What is really good is if you can reduce down to a test case that
anyone could run to see the behavior your are seeing. Something like
my example, for example.
> What you didn't answer, or at least if you did I didn't understand the
> answer, is actually where I was having my biggest problem.
> uteuds04:wtu_dev > sed --version
> GNU sed version 3.02
Yes, GNU sed version 3.02, thank you.
> ... doesn't recognise ^ to mean "start of line" or $ to mean "end of
> line". I found a similar issue later with the pattern below (supposed to
> trim spaces and nulls from the end of lines) not working because it
> didn't understand the $.
>
> s/ .*$//
That looks fine to me. See the difference in the following output.
echo 'foo ' | od -c
echo 'foo ' | sed 's/ .*$//' | od -c
Note that in the context of '/.*$/' the $ is not needed. The .* will
match as much as it can and will match all of the way to the end of
line. So you don't need it there and I would not include it.
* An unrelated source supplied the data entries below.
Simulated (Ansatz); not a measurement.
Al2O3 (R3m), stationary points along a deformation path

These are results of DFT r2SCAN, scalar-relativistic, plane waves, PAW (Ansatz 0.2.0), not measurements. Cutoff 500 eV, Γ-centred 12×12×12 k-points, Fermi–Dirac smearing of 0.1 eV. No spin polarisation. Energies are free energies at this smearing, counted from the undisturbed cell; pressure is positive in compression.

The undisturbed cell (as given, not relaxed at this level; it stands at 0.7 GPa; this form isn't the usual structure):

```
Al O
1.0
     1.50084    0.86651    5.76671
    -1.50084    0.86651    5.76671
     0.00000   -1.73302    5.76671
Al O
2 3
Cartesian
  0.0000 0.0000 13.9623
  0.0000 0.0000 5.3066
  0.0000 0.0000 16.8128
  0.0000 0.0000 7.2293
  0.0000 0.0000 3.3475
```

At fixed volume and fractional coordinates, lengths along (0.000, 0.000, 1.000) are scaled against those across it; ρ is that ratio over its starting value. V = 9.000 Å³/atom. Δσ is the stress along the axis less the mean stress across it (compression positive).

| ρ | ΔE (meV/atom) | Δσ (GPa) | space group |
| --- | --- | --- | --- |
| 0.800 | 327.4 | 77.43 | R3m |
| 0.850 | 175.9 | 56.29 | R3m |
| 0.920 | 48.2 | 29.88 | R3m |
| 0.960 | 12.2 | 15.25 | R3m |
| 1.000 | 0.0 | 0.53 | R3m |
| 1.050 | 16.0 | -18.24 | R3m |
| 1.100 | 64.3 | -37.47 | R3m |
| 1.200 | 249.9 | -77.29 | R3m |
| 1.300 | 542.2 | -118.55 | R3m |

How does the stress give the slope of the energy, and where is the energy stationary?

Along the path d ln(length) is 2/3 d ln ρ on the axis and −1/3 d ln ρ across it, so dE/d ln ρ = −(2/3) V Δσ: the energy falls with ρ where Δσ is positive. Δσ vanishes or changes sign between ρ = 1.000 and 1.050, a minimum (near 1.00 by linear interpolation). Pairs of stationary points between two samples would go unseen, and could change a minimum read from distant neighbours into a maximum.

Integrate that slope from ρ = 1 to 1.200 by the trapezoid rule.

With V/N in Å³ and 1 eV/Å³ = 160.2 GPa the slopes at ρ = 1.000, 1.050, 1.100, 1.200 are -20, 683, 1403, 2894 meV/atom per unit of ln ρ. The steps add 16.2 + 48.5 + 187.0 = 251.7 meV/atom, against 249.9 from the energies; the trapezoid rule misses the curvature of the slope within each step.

echo 'foo ' | sed 's/ .*//' | od -c
> Looking at the man page for regexp I found the following ...
>
> ***
> -lineanchor Changes the behavior of `^' and `$' (the
> ``anchors'') so they match the beginning
> and end of a line respectively. This is
> the same as specifying the (?w) embedded
> option (see METASYNTAX, below).
> ***
>
> So my question is, can I get sed to interpret ^ to mean start of line
> and $ to mean end of line and if so then how?
That is the default. So I am at a loss as to the behavior you are
seeing. In fact I would go so far as to say this is fundamental
behavior for sed and if that were broken then there would be many,
many reports of it.
Could you reduce the problem to something like this:
echo 'foo' | sed 's/^foo/bar/'
bar
Clearly that should how that ^ is matching the beginning of line.
> Regarding your gripe about my email disclaimer, all I can do is
> apologise, stand corrected and thank you for the etiquette lesson. I
> don't like them either but legal say we have to use them.
Please try to educate them.
> In order to suppress it I have to first remember and then jump
> through a couple of hoops hoping that no one is looking.
Thank you very much for the extra effort you put into the message.
If this is really such a problem for you then I would instead find a
free email account elsewhere on the Internet. There are many free
email alternatives available. Then you could use it for your
interactions instead of using your employer's account.